When Susan Clark and I fix up a meeting over the phone, she tells me she’ll be the large white woman; I tell her I’ll be the small brown one. That settled, when we finally sit down across cups of coffee, she tells me the story of how her very British great-grandparents decided to cross the seas and settle down in hot and faraway Madras. It’s a common enough story but no less nostalgic for that, and Susan is part of a legion of English people who come to India looking for their roots; for graves, homes or other reminders of their forebears from the Raj era.
Susan has brought with her beautiful pictures from the family albums, sepia-tinted images of an era gone by — horse-drawn buggies with footmen in attendance, stunning bungalows, or posing with the ayah’s children in traditional paavadai-sattai.
She has not been very lucky in her search — not one of the lovely houses or gardens can be traced today. The scribbled notes on the backs of the fading pictures just say Vepery, or name the studio as R. Venkiah Bros., not really much to go on.
When Ellen and Herbert Lakin arrived in Madras in 1900, Herbert took up a job in Brady Textiles (which I tried googling but drew a blank) and a house in Vepery. Their two children were Edith and Herbert. And Susan is Edith’s grand-daughter. None of these lines were so clearly drawn when Susan embarked on this trip and it took an aunt (one of those genealogically inclined ones that every family has) to remind her.
Now in Madras, Susan talks of how the images she encounters everyday stir memories of her grandmother — stories heard as a child; showcases with ivory elephants or wooden horses; or even a certain way her grandmother’s rooms were decorated.
“Her home was always full of beautiful fabrics. I see colourful tablecloths and drapes and I remember them in her home.”
We peer at the photographs and wonder how Ellen and Herbert could have possibly endured those high stiff collars, those full lacy sleeves, and the corsets in the heat of Madras.
And when they went back to cold, wet Manchester in the 1920s, to a post-War England, it must have been another culture shock. No more carriages and bungalows, banquets, ayahs or glorious sunshine but the reality of queues, rations and endless grey rain. In fact, says Susan, her grandmother Edith got the reputation of being a bit of an oddity with her talk of mansions and servants and suchlike.

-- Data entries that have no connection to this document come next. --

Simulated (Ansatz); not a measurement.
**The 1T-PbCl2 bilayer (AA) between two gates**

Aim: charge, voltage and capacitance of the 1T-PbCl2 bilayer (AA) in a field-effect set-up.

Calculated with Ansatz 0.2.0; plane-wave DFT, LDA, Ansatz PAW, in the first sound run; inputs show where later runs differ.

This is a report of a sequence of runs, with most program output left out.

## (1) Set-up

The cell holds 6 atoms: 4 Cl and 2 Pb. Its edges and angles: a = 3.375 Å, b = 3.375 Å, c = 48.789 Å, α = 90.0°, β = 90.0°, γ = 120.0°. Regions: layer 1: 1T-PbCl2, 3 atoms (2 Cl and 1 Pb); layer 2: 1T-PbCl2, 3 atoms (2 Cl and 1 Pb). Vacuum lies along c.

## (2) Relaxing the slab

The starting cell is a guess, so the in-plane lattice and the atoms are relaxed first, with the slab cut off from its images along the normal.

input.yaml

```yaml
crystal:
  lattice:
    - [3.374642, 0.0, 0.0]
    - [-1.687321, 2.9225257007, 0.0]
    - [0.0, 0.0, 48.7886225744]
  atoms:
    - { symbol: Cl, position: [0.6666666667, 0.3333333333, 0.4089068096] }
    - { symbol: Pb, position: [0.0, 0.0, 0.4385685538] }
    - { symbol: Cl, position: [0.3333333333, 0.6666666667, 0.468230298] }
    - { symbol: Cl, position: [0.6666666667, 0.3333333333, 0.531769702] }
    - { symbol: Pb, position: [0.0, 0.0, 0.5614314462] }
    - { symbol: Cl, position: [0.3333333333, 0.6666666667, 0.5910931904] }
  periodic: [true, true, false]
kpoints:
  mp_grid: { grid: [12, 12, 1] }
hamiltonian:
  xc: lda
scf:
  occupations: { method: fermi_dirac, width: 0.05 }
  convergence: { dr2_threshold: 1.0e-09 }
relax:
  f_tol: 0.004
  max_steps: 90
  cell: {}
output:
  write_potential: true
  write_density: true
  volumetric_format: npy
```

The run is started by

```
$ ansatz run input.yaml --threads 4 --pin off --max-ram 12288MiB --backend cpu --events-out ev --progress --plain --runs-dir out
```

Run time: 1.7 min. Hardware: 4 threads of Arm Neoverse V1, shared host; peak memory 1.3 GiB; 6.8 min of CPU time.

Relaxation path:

Susan inherited from her grandmother a little box of trinkets, which she hoarded but never really paid much attention to.
“Now in Chennai, when I see the women around, I realise how many of those pieces are from here,” she says. Beads, seeds and shells, Susan is finally able to put a name to her baubles. And it’s clear that she is charmed by this whole remembrance of things past that she is doing on this trip.
I leave her busily making plans to see if she can find a mention of her grandparents in the old wedding registry at St. Mary’s Church.